After users create these LFs, Snorkel Flow applies Label Models (weak supervision algorithms) on the class labels without taking the text directly into account.
Snorkel Flow offers two ways to train models: in-app or via the Python SDK. Using Python, any custom model that includes language-specific functionality can be trained in the platform. Alternatively, you can quickly iterate on application development fully within the UI when using the models available natively in Snorkel Flow. Currently, we support two approaches that apply to non-English languages:
- Vectorizer + Classify: In this case, the platform applies the Count/TFIDF Vectorizer from Sci-Kit learn on text fields to produce a numeric vector, followed by Logistic-Regression or XGBoost. The scikit-learn vectorizer depends on English-like word boundaries but can be easily modified in code (see this example for Japanese)
- Running a transformers model: In this case, the user can substitute a different model in the Hugging Face repository by modifying the Model Options JSON. In the example below, I swapped ‘distilbert-base-uncased’ from English for the multi-lingual model with no additional coding.
The analysis tools within Snorkel Flow focus on differences between the Label Model and the End ML Model. It supports any language and modality, so you can take advantage of the guided error analysis regardless of which language you’re classifying.
Overall, the goal of the Snorkel Flow platform is to maximize flexibility.
Next, we will show how these abilities were applied to two use cases.
Chinese Named Entity Recognition (NER) Study
Named entity recognition has been a well-researched topic in the field of Natural Language Processing, but NER research in Chinese has received less attention than other languages even though over 16% of the world’s population speaks and reads Chinese. Chinese-language NER research lags other languages primarily due to the lack of widely available Chinese NLP datasets—though characteristics of the Chinese language, such as a lack of delineation between characters and words as well as the special radicals, strokes, and glyphs, also complicate standard NER techniques.
For this task, we used a Chinese NER dataset drawn from the social media website Sina Weibo. This dataset comes with several types of entity types labeled, such as “person,” “location,” etc., and we used a random sample of these labels as the hold-out dataset.
Because Chinese is not space-delimited, we customized the preprocessor within Snorkel Flow to consider each character as its individual entity and calculated end-model metrics based on that.

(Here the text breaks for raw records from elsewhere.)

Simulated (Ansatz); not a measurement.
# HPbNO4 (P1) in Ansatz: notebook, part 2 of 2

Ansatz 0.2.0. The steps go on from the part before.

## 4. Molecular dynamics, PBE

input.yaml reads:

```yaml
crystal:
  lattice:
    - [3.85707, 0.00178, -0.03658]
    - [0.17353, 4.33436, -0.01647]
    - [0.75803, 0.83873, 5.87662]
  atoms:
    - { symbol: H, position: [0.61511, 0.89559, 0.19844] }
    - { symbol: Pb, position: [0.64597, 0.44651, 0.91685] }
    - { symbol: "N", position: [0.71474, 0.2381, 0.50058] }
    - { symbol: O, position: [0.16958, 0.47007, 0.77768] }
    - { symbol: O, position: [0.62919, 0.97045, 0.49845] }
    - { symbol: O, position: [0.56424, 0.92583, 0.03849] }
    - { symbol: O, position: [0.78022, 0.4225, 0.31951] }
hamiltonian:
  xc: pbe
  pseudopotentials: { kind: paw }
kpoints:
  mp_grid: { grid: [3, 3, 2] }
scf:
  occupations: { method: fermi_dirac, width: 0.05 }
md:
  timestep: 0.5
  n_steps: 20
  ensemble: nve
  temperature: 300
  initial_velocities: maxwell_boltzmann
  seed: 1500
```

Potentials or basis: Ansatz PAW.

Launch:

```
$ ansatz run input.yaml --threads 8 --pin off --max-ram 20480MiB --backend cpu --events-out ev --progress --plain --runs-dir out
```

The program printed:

We used several different labeling functions to quickly generate labels for these entities. One, a regex-based labeling function, extracted a span based on its context. For example, if someone says “my name is”, then the three Chinese characters after that are most likely to be a person since most Chinese names are made of three characters. We also imported a list of popular Chinese cities and districts to quickly label entities that are related to Location.
We then fine-tuned a language model with multilingual capabilities (bert-base-multilingual-cased on Hugging Face) with the labels we created from Snorkel Flow. This language model achieved the benchmarked results below after a single iteration, which exceeded the dataset benchmark of 72.77% across all entities.
|Entity Type||F1 (Token-Level)|
In this case, the ability to customize how the data is preprocessed and embedded allows Snorkel Flow to handle other languages that don’t use the same tokenization mechanism as English. After that, programmatic labeling and the flexibility to import multilingual language models directly on the platform accelerates this workflow and makes iteration much faster and easier.
Next, we wanted to understand how Snorkel Flow could be used to scale across multiple languages. If a user develops a model for English, what can be reused to solve the same problem in Spanish?
For this task, we used this dataset of tweets related to soccer in English, Spanish, and German. The dataset has binary sentiment labels that were originally generated by Amazon Comprehend.
We first trained a model on English and then tested its performance on a second language with no fine-tuning. In order to make this possible, we needed to use a Language Model with multilingual capabilities. Note that a model based on “Bag-of-Words” would not work since the vocabulary is different in every language.
We chose two modeling approaches:
- Multilingual BERT (MBERT): As discussed previously, this is a language model with the BERT architecture that was trained on 104 languages.
- Multilingual Universal Sentence Encoder (MUSE) + Logistic Regression: The MUSE model produces an embedding given a sentence from 16 languages. Logistic Regression is the simplest strategy for turning it into a classifier (a deeper neutral network could be substituted instead).
Without any fine-tuning, the results were as follows:
For both language pairs, the MUSE model outperformed MBERT. This could happen for many reasons, including:
- MUSE only includes 16 languages, not 104, so it has a better ability to encode the signal specific to those languages.
- MBERT became too fine-tuned to English (the first language). In the second model, only the weights of LogReg were changed, so it was less likely to overfit.
In any case, the advantage of Snorkel Flow is that these results can be used among other signals. Both of the English models can be incorporated as LFs and their signals can be combined. With Snorkel Flow’s analysis tools, we can discover where these models are failing and write language-specific rules to complement them.
These examples showcase a few capabilities that help data science and machine learning teams to adapt NLP models to a wide variety of languages.